Understanding the difference between a toolbar and a browser theme can be difficult for the average user. Here is one way to think about it: a browser theme can have a toolbar as part of its interface, as a toolbar can be integrated within a theme. The reverse is not possible. It is important to understand the functionality of a toolbar versus a browser theme.
We have toolbars on our computer monitors, and these are widgets. These are on-screen tabs, buttons, menus, icons, or other input/output components that we use. Toolbars give us easy access to what we need in our office suites, and web browsers. Most of the time a toolbar is located horizontally at the top or bottom of our screens.
There are (2) types of toolbars:
This is where we keep our ‘favorite go to’s’ and all contemporary web browsers have these (Firefox, Safari, IE, and Chrome). The bookmark toolbar provides the user with quick access to all the information they frequently seek out online including web bookmarks, folders of bookmarks, live bookmarks, and web/info feeds.
Modern websites like Facebook, MySpace, and CNN.com have website toolbars. This type of toolbar provides the user with quick access to a specific website’s features. For example on Facebook, we are able to quickly access the features we need by using the tool bar. Example: Home, Profile, Account, Messages, Chat, etc.
Website toolbars are different from Bookmark/Browser toolbars as website toolbars appear when a user is on a specific site unlike bookmark/browser toolbars, which appear consistently no matter which site a user is surfing through.
As indicated above, browser themes can have toolbars implemented within the theme. A toolbar can be part of the overall theme whereas a browser theme cannot be part of a toolbar. The big difference between a toolbar and a browser theme is that browser themes have more complex graphics. Visually this is a huge difference as the user can see much more on the theme in a very defined and bold way.
Browser themes have the ability to take the information that is being presented to the user and not only make it interactive, but update with new designs and graphics on a regular basis. These (3) qualities are what separate browser themes from standard toolbars.
Graphic Ability – Heavy graphic design is needed to create a browser theme as its parts are much more complex than that of a standard toolbar. These graphic abilities engage the user visually and capture their attention in ways beyond that of a standard toolbar.

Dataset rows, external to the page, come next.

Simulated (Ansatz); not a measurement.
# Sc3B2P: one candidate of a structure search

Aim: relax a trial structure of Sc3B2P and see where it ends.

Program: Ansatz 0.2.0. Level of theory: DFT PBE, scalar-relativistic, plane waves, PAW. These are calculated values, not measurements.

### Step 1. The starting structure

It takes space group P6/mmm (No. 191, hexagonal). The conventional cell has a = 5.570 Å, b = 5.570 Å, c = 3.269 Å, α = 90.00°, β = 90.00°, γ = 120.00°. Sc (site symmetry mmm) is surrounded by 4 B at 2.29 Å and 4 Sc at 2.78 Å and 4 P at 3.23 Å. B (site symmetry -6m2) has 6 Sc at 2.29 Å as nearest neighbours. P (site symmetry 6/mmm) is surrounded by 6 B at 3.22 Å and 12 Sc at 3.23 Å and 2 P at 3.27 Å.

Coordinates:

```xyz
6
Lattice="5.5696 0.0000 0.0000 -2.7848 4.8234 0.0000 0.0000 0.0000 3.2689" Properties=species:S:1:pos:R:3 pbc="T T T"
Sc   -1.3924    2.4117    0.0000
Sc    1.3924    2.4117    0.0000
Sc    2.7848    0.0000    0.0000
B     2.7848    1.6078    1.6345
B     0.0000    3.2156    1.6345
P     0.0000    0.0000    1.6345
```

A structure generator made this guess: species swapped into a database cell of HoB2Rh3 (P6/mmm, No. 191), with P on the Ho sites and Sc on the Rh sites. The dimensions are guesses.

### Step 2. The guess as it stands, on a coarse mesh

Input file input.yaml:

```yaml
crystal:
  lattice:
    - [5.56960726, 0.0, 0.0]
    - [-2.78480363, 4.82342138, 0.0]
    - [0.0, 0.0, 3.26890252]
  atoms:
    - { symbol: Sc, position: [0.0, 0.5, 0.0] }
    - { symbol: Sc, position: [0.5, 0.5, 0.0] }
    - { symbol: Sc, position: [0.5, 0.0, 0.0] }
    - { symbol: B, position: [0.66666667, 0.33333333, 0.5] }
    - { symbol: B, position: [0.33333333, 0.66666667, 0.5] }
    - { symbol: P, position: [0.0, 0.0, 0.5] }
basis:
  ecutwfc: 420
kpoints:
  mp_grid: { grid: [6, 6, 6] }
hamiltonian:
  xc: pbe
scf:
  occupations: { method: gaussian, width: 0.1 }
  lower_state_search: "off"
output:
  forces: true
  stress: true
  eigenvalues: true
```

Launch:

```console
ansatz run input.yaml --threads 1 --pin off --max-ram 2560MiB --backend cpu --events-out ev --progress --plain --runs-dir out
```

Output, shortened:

Interactive Ability – Browser themes are alive as they provide news feeds, videos, and links to social media sites directly in the browser. A standard toolbar does not have this ability.
Updates – The information in a browser theme can be updated. Unlike standard toolbars, where the user quickly tires of the stagnant information presented to them; browser themes keep the user engaged by frequently changing the appearance of graphics and interactive information provided.